Advisory Committee on Ethics: Guidance for Generous and Respectful Engagement
The Advisory Committee on Ethics (ACE) is inspired by the Seven Grandfather Teachings which are a “set of Anishinaabe guiding principles passed down from generation to generation to guide the Anishinaabe in living a good life in peace and without conflict”Footnote 1. These have been loosely translated as love, respect, bravery, truth, honesty, humility, and wisdom.
As individuals and collectively, we will endeavor to foster a climate of respectful and generous engagement by committing to showing up and acting in accordance with these principles and practices. We will be intentional about recognizing and, where possible, mitigating the force and impact of epistemic justice. We aim to “walk the walk” as members of communities, as Canadians, and as global citizens.
Guiding Principles
- Adopt a Growth Mindset: Foster openness to encourage respectful dialogue and seek out diverse perspectives. Distinguish arguments from the individuals who hold them and engage generously in the pursuit of understanding and consensus.
- Be Brave: Be courageous in welcoming and expressing perspectives that may be difficult for others to hear. Be attentive to context and how it may influence how our words and actions are interpreted.
- Be Evidence-based: Ensure that a broad range of evidence informs our approach and guides our recommendations.
- Be Humble: Intentionally take steps to create safer spaces – be humble and attentive to words and behaviours that have the power to wound or harm, or to foster damaging hierarchies. Commit to engaging with one another with humility and take steps to recognize one’s own advantages, disadvantages, assumptions, partial perspectives, and biases.
- Be Inclusive: Commit to meaningful and respectful engagement. Be welcoming and value academic, lived, and living experiences equally. Express solidarity by treating one another with equal concern and respect. Put people first, and prioritize relationships, recognizing the intrinsic value of all people.
- Be Innovative: Provide leadership in relation to complex ethical issues and be willing to provide guidance that challenges the status quo.
- Be Pluralistic: Recognize the strength of diversity and peaceful co-existence to ensure fair and effective ways of moderating exchanges between those who hold differing perspectives and values.
- Be Reflexive: Commit to habits of reflexivity and recognize the iterative nature of the process of discovery.
- Be Transparent: Support clarity and transparency by keeping each other informed of information relevant to the effective performance of duties. Be attentive to and manage real, potential, or perceived conflicts of interest and conflicts of duty. Remain open to ongoing enquiry and to review.
Best Practices for Committee Engagement
- Acknowledge individual responsibility to co-create a safer space that fosters honest and free discussion.
- Acknowledge the valuable lived experiences, abilities, and knowledges that each individual brings.

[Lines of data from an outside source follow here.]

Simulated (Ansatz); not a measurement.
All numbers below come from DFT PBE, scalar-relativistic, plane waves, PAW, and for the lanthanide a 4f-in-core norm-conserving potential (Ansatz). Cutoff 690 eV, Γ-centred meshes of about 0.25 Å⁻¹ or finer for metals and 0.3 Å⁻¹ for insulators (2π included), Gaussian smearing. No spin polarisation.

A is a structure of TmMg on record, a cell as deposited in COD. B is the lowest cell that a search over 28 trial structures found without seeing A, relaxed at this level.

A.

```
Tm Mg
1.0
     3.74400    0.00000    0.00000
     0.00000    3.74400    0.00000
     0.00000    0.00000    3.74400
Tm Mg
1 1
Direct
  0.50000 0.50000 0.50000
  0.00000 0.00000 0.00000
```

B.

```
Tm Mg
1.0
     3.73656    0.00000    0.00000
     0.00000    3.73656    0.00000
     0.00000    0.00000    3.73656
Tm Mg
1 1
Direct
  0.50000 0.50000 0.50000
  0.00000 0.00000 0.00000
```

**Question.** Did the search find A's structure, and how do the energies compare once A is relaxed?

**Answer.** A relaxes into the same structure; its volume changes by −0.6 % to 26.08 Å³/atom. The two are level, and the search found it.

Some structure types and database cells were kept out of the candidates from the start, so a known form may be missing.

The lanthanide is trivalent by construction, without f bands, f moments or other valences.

- Agree to use discretion and to keep the specifics of meeting discussions confidential. What is said in meetings, stays there. What is learned in meetings, leaves there.
- Assume positive intentions and take responsibility for the outcomes of your actions.
- Challenge ideas, not individuals. Give people grace and space for discussion and dialogue and recognize we are all at different places on our journey.
- Exhibit self-reflection and agree to hold one another accountable to foster generosity, humility, and openness to engagement. Acknowledge the complexity of the questions you are charged with answering.
- Keep an open mind about that which you do not know. Recognize that there is always more that can be learned.
- Practice active listening. Listen to understand, not to react, and ask clarifying questions.
- Provide opportunities for everyone to contribute and facilitate engagement by eliciting verbal, written, or other forms of feedback.
If at any time you feel that the guiding principles or best practices above are not respected during a committee engagement, please reach out to one of the Co-Chairs.